How the Moussaoui Case Crumbled


    Zacarias Moussaoui

    U.S. authorities easily nabbed Zacarias Moussaoui in the weeks before 9/11, but prosecuting the alleged terrorist has been far from smooth. Here are the twists and turns in a case many thought would be open-and-shut:

    When Zacarias Moussaoui was enrolled in flight school in Eagan, Minn., he could have easily looked up in the sky to see the kind of airplane he wanted to fly. Along the approach to the Minneapolis-St. Paul airport, 747s screamed overhead day and night. His flight instructor at Pan Am International Flight Academy found Moussaoui genial but clueless and totally unable to explain why he wanted to pilot a 747. The school's administration called the fbi, and he was arrested nearby on Aug. 16, 2001. When investigators interviewed the 33-year-old French Moroccan and asked him whether he planned to use a plane for a terrorist attack, he either did not answer or asked for a lawyer, according to different sources familiar with the session. He was then held for overstaying his visit to the U.S.

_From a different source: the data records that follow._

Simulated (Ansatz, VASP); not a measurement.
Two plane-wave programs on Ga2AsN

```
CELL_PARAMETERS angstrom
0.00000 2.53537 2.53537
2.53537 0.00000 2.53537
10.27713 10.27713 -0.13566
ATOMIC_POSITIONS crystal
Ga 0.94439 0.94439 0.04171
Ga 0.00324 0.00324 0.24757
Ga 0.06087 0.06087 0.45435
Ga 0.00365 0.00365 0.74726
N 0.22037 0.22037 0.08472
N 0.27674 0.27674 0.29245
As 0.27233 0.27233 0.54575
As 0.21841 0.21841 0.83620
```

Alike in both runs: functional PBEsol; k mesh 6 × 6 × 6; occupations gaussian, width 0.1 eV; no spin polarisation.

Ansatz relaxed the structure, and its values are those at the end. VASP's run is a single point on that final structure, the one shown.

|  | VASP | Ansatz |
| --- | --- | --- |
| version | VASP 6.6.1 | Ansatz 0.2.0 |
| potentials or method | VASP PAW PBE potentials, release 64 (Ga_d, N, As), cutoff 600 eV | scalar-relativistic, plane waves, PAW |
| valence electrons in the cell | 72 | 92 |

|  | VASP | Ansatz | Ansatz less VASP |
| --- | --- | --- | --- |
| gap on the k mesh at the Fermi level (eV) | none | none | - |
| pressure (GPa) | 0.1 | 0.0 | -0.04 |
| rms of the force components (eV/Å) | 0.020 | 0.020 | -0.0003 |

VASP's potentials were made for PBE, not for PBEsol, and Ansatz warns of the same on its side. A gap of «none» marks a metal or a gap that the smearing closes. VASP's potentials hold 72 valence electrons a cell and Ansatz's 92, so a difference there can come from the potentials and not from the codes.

    Less than a month after he was locked up, 19 al-Qaeda operatives boarded four commercial jetliners and turned them into aerial bombs, killing more than 3,000 people in the worst terrorist attacks ever on U.S. soil. Within days, investigators began piecing together intriguing parallels between Moussaoui's actions and those of the hijackers. He had come to the U.S. to attend flight school, just like the hijackers; he too had purchased knives; he too possessed flight manuals for commercial jets. Three months to the day after the attacks, Attorney General John Ashcroft proudly announced a showstopping list of conspiracy charges against Moussaoui—who the government strongly hinted was the missing 20th hijacker—calling the indictment "a chronicle of evil." He was—and remains—the only person in the U.S. charged in connection with 9/11.

    Nearly two years later, the government's case, which had been billed as a slam dunk, is a shambles. On Oct. 2, U.S. District Judge Leonie Brinkema said prosecutors could not seek the death penalty for Moussaoui and could not even allege that he had a link to the 9/11 conspiracy. She put those shackles on the government's case because it had denied the defendant, on national-security grounds, access to witnesses who were in a position to say whether he was part of the 9/11 gang—Ramzi Binalshibh, Khalid Sheikh Mohammed and other key al-Qaeda figures the U.S. has captured. Prosecutors are appealing the decision, with their first briefs due this week. But if they lose, they may be stuck with a precedent that would allow defendants access to avowed terrorists, perhaps inspiring the government in the future to try all such cases in military tribunals. Unless Moussaoui's prosecutors yank the case into a tribunal, it would mean that they would have to pursue much reduced charges. Instead of proving Moussaoui to be an actor in a plot that murdered thousands, they would have to accuse him of simply being a me-too schemer whose efforts went nowhere.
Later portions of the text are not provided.